THE BIBLE MEETS LIFE
Let’s admit it: we’ve all been amazed by a magician’s trick or illusion. Whether it was making his assistant disappear, sawing a person in half, or even a sleight-of-hand card trick, we’ve wondered: How did he do that?
Later, if we discover how he created the illusion, our amazement vanishes as quickly as the assistant. The next time we see that illusion, it seems so obvious what’s actually going on. What changed? We were able to see things from the magician’s perspective.
The way we see people can play tricks on us, too. Our perception or opinion of a person can be skewed by our own prejudices and selfcenteredness, or even by how we hope that person can benefit us. We can be blinded by our own sinfulness.
But when we see people from God’s perspective—the One who created us in His image—relationships change. In a famous story from 2 Samuel 11, King David gave us a tragic example of what happens when we fail to see people from God’s perspective.
WHAT DOES THE BIBLE SAY?
2 Samuel 11:1-4
1 In the spring when kings march out to war, David sent Joab with his officers and all Israel. They destroyed the Ammonites and besieged Rabbah, but David remained in Jerusalem. 2 One evening David got up from his bed and strolled around on the roof of the palace. From the roof he saw a woman bathing — a very beautiful woman. 3 So David sent someone to inquire about her, and he said, “Isn’t this Bathsheba, daughter of Eliam and wife of Uriah the Hittite?” 4 David sent messengers to get her, and when she came to him, he slept with her. Now she had just been purifying herself from her uncleanness. Afterward, she returned home.
Sin comes in all sizes and shapes. Some sins are blatantly obvious, others hide in the shadows where we think no one else can see. We tend to categorize some sins as worse than others, but they all share two things in common: all sin is rebellion against God, and all sin begins in the heart.
We see in David a prime example that sin begins in the heart. That may seem ironic, since Scripture refers to David as a man after God’s own heart (see 1 Sam. 13:14; Acts 13:22). Yet he was still a man with a sinful nature—one that was on display throughout his encounters with Bathsheba, her husband, and the many people who witnessed the actions of a man who was supposed to represent God’s righteousness as their king.

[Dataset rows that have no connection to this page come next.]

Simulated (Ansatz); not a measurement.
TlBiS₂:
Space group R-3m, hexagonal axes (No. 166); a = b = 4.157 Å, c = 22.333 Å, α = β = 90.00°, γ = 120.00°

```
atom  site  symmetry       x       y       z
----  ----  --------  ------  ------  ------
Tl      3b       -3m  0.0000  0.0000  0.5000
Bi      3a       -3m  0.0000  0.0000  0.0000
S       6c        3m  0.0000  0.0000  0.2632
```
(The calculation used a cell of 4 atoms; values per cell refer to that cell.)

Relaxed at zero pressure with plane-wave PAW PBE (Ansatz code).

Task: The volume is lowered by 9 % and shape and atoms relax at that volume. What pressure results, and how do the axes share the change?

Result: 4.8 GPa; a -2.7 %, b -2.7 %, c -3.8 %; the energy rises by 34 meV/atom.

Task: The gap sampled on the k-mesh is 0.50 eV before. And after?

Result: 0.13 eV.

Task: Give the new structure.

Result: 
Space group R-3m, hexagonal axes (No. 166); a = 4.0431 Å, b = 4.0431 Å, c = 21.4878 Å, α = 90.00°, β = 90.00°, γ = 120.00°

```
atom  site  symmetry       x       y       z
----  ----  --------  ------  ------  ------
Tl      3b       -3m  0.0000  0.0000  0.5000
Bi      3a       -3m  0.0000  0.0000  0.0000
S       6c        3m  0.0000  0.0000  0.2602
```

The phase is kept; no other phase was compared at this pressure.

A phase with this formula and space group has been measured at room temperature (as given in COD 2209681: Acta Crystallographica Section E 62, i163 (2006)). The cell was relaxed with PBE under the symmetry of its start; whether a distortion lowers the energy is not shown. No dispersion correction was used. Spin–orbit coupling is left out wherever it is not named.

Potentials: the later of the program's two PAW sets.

As we dig into the text, we’ll find three key stages of David’s downward spiral into sin.
1. David looked at Bathsheba. Walking on the rooftop of his palace, David happened to see “a very beautiful woman” bathing. No harm done—yet. It’s easy to see things we shouldn’t, especially in today’s culture. The problem is that David didn’t just glance at Bathsheba and then avert his eyes. He looked, and he kept looking.
2. David asked about Bathsheba. David gazed long enough for his “accidental” sighting to turn to lust. Then he wanted to know who he was lusting for. In the space of a moment, David stopped viewing Bathsheba as a woman made in the image of God. Instead, she became nothing more than an object for his enjoyment.
3. David sent for Bathsheba. Having reduced Bathsheba to an object in his mind, David used his power as king to grab what he desired. We don’t know if Bathsheba responded to David’s summons out of fear or ignorance—nor do we know at what point she understood David’s intentions. What we do know is that Bathsheba’s motives are not the point of the story. It’s David’s motives, as well as his actions, that deserve our scrutiny.
Discussions of this passage usually center on the sin of adultery, which is understandable. Sex outside a marriage relationship was explicitly prohibited in the law (see Ex. 20:14), and David certainly knew that. But behind David’s willingness to commit adultery was an equally grievous sin: failing to see Bathsheba’s worth as a person created by God in His own image.
Put simply, David failed to see Bathsheba as God saw her—and that failure opened the door to sin.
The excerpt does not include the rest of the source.